Geoff Le Pard, who entertains us so hugely with stories on his TanGental blog, would have us believe that he was once a lawyer. This cannot be true. No teenager could have had such a past profession. And Geoff is surely in his teens. Who else could so convincingly represent the mind of a nineteen-yer-old, as he does in ‘Dead Flies and Sherry Trifle’, which I finished reading yesterday?
We know that this writer is a master of dialogue, which he uses to great effect in this tale of intrigue, crooked dealings, bullying, and burgeoning sexual angst. It is funny too. I won’t reveal the story, but every time I read the name of the character ‘Nigel Sodding Parsons’ – almost always ‘Nigel Sodding…….’, I heard the voice of the hapless Harold Spittle, and could hardly stifle a giggle. Doesn’t that strike a chord with anyone who has experienced the pungent wit of adolescent relationships?

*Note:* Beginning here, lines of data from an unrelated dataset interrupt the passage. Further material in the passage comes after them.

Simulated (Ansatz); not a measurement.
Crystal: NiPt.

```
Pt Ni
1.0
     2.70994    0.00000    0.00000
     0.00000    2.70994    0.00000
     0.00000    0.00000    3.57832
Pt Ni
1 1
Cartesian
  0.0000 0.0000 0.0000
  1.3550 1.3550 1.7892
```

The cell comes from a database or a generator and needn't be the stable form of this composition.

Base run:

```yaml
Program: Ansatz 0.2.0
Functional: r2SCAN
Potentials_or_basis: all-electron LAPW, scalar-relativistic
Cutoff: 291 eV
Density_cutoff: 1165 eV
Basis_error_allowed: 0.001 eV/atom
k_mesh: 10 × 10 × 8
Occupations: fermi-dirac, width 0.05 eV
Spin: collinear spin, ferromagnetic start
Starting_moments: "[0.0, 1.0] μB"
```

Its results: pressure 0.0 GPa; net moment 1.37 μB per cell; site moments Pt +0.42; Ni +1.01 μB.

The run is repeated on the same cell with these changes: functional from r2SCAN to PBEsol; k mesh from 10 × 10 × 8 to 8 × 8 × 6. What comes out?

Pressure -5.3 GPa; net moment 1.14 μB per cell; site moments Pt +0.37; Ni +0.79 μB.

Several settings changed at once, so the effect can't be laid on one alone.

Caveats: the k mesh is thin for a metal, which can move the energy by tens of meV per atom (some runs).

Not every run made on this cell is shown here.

The setting is on the fringes of The New Forest, where Geoff grew up, and where I now live. The story, with its focus on interplay between the characters, and its rising tensions, could take place anywhere. The period, for those of us who lived through the UK’s scorching summer of 1976, is well described; the heat of the sun synchronising so well with that of Harry’s hormones.
Nice one, Geoff.
Today, the amaryllis that Frances gave us for Christmas produced its final bloom;
whilst our crocuses are reaching their peak.
Helen brought her grandson, Billy, for a visit this afternoon. I made a print for him to take home to Stephanie and John, his Mum and Dad.
Shelley joined us later on.
After our guests had retuned to their homes, Jackie drove me,
via the Lymington River mirror,
to catch the sunset reflected on Hatchet Pond,
and the flooded heath near Beaulieu.
This evening we dined on Thai prawn fishcakes followed by smoked haddock and Davidstowe cheddar cheese fishcakes, with ratatouille, carrots, green beans, and mashed potato. We both drank Louis de Camponac sauvignon blanc 2014.